Meet | Youtube Stream


Hi all,


The presentation will be via Meet and all questions will be addressed there. If you cannot attend live, the event will be recorded and can be found afterward at
https://sites.google.com/modelingtalks.org/entry/modelling-societal-dynamics-with-historical-data


Abstract:
Individual human societies have increased in scale and complexity from tens to billions of people over the last six millennia, accompanied by repetitive collapse and fragmentation. We discuss efforts by ourselves and colleagues in the Seshat Databank project to understand these complex dynamics using a variety of techniques, highlighting two recent quantitative models exploring the drivers of increasing social scale and, conversely, crisis fragmentation in different historical contexts. We discuss ongoing work to adapt these models to contemporary societies, noting the benefits and challenges of translating historical insights to help navigate the complex challenges faced in the modern world.

 

Bios:

James Bennett is associate faculty at the Complexity Science Hub in Vienna. Since 2015 he has been a part of Seshat: Global History Databank. His research investigates the dynamics of human history, in particular the rise, spread, and fall of societies, from the Neolithic to the modern. Prior to this he was Vice President of Recommendation Systems at Netflix and responsible for the Netflix Prize.

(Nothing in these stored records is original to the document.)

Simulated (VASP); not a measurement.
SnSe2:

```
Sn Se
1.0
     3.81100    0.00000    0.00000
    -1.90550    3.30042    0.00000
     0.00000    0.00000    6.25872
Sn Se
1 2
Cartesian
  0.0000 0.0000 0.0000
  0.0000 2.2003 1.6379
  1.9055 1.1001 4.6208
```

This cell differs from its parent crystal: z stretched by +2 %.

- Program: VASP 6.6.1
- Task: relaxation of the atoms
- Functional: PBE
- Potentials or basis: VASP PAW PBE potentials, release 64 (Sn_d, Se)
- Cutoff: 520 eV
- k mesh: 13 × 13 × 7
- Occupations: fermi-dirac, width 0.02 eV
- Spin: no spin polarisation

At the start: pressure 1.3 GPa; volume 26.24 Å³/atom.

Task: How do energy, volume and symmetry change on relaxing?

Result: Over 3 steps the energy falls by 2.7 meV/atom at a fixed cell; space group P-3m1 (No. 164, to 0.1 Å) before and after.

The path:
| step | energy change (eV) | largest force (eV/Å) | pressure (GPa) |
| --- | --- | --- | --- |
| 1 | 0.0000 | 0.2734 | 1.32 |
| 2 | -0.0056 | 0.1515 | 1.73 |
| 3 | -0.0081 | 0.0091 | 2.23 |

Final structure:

Daniel Hoyer is a computational historian and complexity scientist. He has been part of Seshat: Global History Databank since 2014 and is currently an affiliated researcher with the Complexity Science Hub, Vienna and the SocialAI lab at the University of Toronto. His research seeks to understand societal responses to shifting ecological, social, and economic contexts that determine well-being outcomes in the past, as well as how this may shed light on critical social pressures today.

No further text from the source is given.